For most of my early teens I lived with my mother in Norfolk, England. Mother was the district nurse. She visited the sick and delivered most of the babies in a group of villages. She was a single parent mother, struggling to educate me well and manage on a meager salary.She was a hurt and embittered woman who gave herself to me with a devotion which both enabled and hurt me.
I was the only server at the local parish church. The “churchmanship” as we then called it, was very middle of the road. Each Sunday there was an early celebration of the Eucharist. Sung Matins followed at 11a.m except on the first Sunday in the month when there was a Parish Communion. Evensong was sung at 6: 30PM.The parish church breathed the faith of all who had worshipped there for hundreds of years.
Our vicar was called up for six months as an army chaplain. While he was away we were served by Roger Boys, a wonderful old priest in his nineties, who attended Lincoln Theological College when the saintly Edward King was Bishop of Lincoln. Fr. Boys, who I remember daily in my prayers was a living link with the Tractarians. He didn’t impose ceremonial on us. He just lived a sacramental faith with great gentleness.
There came a Sunday when he was away. I arrived at church early to be met by the verger. “Tony” he said, “there’s a Roming Catholic priest in the vestry. Go and tell him this is the parish church. He don’t take no notice of me.”
We robed in the tower, so off I went and there stood a venerable old chap wearing a funny hat with a pom pom, a cassock with more buttons on than there seemed to be available material clutching a crumbled long white robe adorned with the sort of lace one usually saw on the back of chairs in the homes of old ladies.
I gulped and blurted out that this was the Parish Church. “Indeed” he said, “a parish dedicated to our Lady. I have come to say Mass.” “Our Lady”, I thought. I think I mumbled that he was wrong. This was Saint Mary’s Church.
Our Parish Communion that day was like nothing I had ever seen. I always seemed to be kneeling at the wrong place, offering the wrong cruet, or standing when I should have been kneeling. The villagers were astounded by his antics but won over by his lovely sermon. He had spent his life as a missionary in Africa and now was retired, living in a nearby village.

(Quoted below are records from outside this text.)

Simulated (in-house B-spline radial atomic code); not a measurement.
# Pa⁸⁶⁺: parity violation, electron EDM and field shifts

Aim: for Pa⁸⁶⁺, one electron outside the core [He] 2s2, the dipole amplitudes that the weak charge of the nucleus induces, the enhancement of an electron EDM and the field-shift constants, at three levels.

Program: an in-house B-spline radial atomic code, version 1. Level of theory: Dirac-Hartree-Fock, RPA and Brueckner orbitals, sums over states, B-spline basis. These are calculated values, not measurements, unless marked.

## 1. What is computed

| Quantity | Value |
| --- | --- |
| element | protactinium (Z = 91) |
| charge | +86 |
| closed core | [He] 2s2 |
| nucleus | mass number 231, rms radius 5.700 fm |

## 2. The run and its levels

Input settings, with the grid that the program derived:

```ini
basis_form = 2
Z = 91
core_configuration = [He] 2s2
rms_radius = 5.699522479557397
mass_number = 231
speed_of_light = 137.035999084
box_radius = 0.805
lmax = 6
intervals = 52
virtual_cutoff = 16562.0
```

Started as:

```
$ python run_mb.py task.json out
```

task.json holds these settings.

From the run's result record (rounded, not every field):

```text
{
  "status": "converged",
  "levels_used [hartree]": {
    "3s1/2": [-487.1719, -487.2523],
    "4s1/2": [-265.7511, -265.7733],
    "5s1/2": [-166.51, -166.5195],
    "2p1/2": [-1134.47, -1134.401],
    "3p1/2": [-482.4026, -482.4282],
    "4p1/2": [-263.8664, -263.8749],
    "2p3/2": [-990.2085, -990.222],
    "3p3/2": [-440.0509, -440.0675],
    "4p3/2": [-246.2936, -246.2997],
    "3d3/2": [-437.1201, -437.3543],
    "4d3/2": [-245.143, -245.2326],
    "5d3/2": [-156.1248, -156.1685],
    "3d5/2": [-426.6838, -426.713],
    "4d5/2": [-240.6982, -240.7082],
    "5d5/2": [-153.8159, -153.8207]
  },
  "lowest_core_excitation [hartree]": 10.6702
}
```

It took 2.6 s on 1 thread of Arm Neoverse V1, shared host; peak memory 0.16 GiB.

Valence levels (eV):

A few weeks later, he turned up early one morning at our house and informed my mother that he was taking me on a day trip to Walsingham. I had no idea why we were going to such a remote village. I was amazed that the old chap was still wearing his cassock and a funny hat. Off we went.
My day at the Shrine of our Lady of Walsingham was a transforming experience. I have a devotion to the place ever since. There is an extraordinary atmosphere of holiness in that little village. Despite the memories of the destruction of the monastery and shrine by Henry VIII’s commissioners and the subsequent evidence of our “unhappy divisions’ in the presence in the tiny village of three shrines, Anglican, Roman Catholic and Orthodox, somehow an aura of the Presence triumphs in a place dedicated to the Theotokos.
The Anglican shrine was restored by an eccentric, Fr. Hope Patten. He had recently died when I first went there. The liturgical devotions there at that time made the Pope look like a Presbyterian. Despite all its eccentricity there was something there. At the holy well people were healed of bodily and spiritual infirmities. “By their trust, “faith” we say. Well that was so with Jesus’s healings. “Your faith has made you whole” What is more excellent that that?” Ritualism and unreformed doctrine some mutter. But are we saved not by right precise doctrine but by faith, by trust in God?
When I was desperately ill a couple of years ago I sent an email to the Anglican Shrine asking for prayers. That amusing encounter fifty seven years ago has left me with an abiding devotion not only to Walsingham but to Mary.
I suppose my devotion is typically Anglican. I am vividly aware in my prayers of the presence of what the Creed terms “The Communion of Saints”. I am challenged and amazed by the faith of a young girl who submitted to the Divine Will to be the bearer of Jesus, True God and true Man. “Look at me”, she said, “I am God’s servant.” Her Son echoed her words when in the Garden he said “Nevertheless not my will but your will be done”. I pray and struggle with that defining act of submission to God. It is at the heart of what evangelicals call a conversion experience.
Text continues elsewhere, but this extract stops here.